We've been harvesting fiddleheads, dandelion greens, chives, scallions, sorrel, and chervil. This weekend the nettles should be ready, and conceivably I can start thinning radish, lettuce, arugula, and spinach sprouts. Yesterday I planted parsley, cilantro, beets, and carrots and wrote two short speeches about Frost Place guest faculty. Tom reconstructed our mailbox post (it was smashed by a snowplow) and saw a yellow-rumped warbler. James telephoned us twice to dither over his exciting summer internship plans, and Paul ran his first-ever 400-meter race in stellar fashion.
The Frost Place conference is approaching rapidly, and suddenly I've received a spate of good news about our faculty. Associate director Teresa Carson's most recent book, My Crooked House, was a finalist for the Paterson Poetry Prize. If I tell you that the winners were B. H. Fairchild and Ted Kooser, you'll understand why her head is spinning. Moreover, guest faculty member Gibson Fay-LeBlanc was just named poet laureate of Portland, Maine--a great honor in a city renowned for its commitment to the arts.

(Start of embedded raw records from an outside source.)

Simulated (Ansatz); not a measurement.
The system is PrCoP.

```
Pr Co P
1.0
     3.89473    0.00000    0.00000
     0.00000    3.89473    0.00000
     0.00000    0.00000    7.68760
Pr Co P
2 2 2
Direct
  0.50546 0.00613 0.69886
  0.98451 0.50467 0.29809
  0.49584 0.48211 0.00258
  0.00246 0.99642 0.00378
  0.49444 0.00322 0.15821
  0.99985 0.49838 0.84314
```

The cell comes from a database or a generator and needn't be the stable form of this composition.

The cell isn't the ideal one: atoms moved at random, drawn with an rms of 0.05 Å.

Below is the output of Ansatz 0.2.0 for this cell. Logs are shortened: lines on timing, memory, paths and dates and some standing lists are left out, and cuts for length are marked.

We do have a few openings left at the conference, and I do hope you'll consider attending. When I say you, I mean you, dear regular reader and commenter; dear emailer of reading recommendations and sharer of posts on Facebook; dear friend of poetry who does not write poems but needs them in his heart; dear friend of poetry who does not teach but wants to make poetry a more intense part of her workaday life; dear teacher who loves poems, or is afraid of poems, or can't figure out how to open his students' eyes to them, or is obsessed with opening her students' eyes to them.
You are the people who will stand on that hillside, gazing out into the complicated skies over Mount Lafayette--blue, mist, cloud, rainbow--watching the eagles shift on their thermals, watching the wet granite shine like a dragon's hoard, and know that this is the place where you need to be.